AT&T is stepping up its fight against copper thieves in California with a program to pay witnesses a bounty of up to $10,000 for information about people who steal wire from the company, including off its utility poles.
Stopping wire theft has always been a priority, but the company is increasing its efforts now, said Bill Chubb, AT&T vice president, core installation and maintenance, in a prepared statement.
Metal theft, especially that of copper, has risen dramatically as the economy has taken a downturn and as the price of metals has skyrocketed. Telephone companies have reported thefts and outages throughout the country as a result of scavengers.
Cable operators have been victimized, too, by thieves unaware that cable plant contains glass, not metal. For instance, an outage on Aug. 7 effecting about 15,800 Tillamook County, Oregon-area customers of Charter Communications was caused by vandals seeking copper, according to press reports. When the damage was located, the plant was found to have been cut into but not severed, leading to the conclusion that thieves were checking the core of the cable.
The price of scrap copper has risen from $1 a pound in 2004 to $3 a pound or more today.
AT&T is also supporting two bills, one in the California Senate and one in the state's Assembly, that would tighten rules regarding the sale of scrap metal.

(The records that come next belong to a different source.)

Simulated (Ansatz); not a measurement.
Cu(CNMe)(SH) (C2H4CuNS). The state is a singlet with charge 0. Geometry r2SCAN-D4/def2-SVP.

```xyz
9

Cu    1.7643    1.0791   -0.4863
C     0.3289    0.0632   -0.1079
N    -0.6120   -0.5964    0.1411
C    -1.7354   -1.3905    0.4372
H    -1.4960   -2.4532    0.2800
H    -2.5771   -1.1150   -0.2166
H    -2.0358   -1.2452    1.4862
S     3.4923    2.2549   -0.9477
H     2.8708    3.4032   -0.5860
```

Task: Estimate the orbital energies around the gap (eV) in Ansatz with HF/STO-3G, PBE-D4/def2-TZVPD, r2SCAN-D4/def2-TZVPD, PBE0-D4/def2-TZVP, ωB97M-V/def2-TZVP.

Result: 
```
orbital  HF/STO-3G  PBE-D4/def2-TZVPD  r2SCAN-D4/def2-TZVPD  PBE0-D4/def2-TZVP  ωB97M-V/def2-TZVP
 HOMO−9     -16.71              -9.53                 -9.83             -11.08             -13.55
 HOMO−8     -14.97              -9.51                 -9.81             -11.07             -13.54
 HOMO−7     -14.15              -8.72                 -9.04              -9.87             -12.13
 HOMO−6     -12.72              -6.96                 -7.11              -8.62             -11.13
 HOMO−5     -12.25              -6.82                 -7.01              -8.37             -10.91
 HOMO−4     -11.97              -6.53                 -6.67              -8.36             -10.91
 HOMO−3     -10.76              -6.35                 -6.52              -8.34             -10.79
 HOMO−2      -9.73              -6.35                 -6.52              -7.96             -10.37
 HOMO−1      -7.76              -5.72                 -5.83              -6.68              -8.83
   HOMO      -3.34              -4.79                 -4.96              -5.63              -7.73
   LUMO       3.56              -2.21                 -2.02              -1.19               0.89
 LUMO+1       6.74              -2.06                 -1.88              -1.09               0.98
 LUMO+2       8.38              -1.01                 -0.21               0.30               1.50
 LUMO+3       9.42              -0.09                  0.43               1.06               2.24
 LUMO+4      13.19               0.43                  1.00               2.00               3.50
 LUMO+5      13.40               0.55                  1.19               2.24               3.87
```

The telco isn't the only provider announcing an anti-theft program this week. In Houston, bundled-services provider Embarq has teamed with CrimeStoppers of Houston to try to curb theft there.
Embarq estimates it has lost $130,000 due to plant thefts in the Texas market in the last 12 months. The partners are offering $6,000 for tips that lead to the identification, arrest and prosecution of plant thieves.
In 2007, Embarq launched similar bounty programs in two of the other markets is serves—Las Vegas and Warren, Ohio.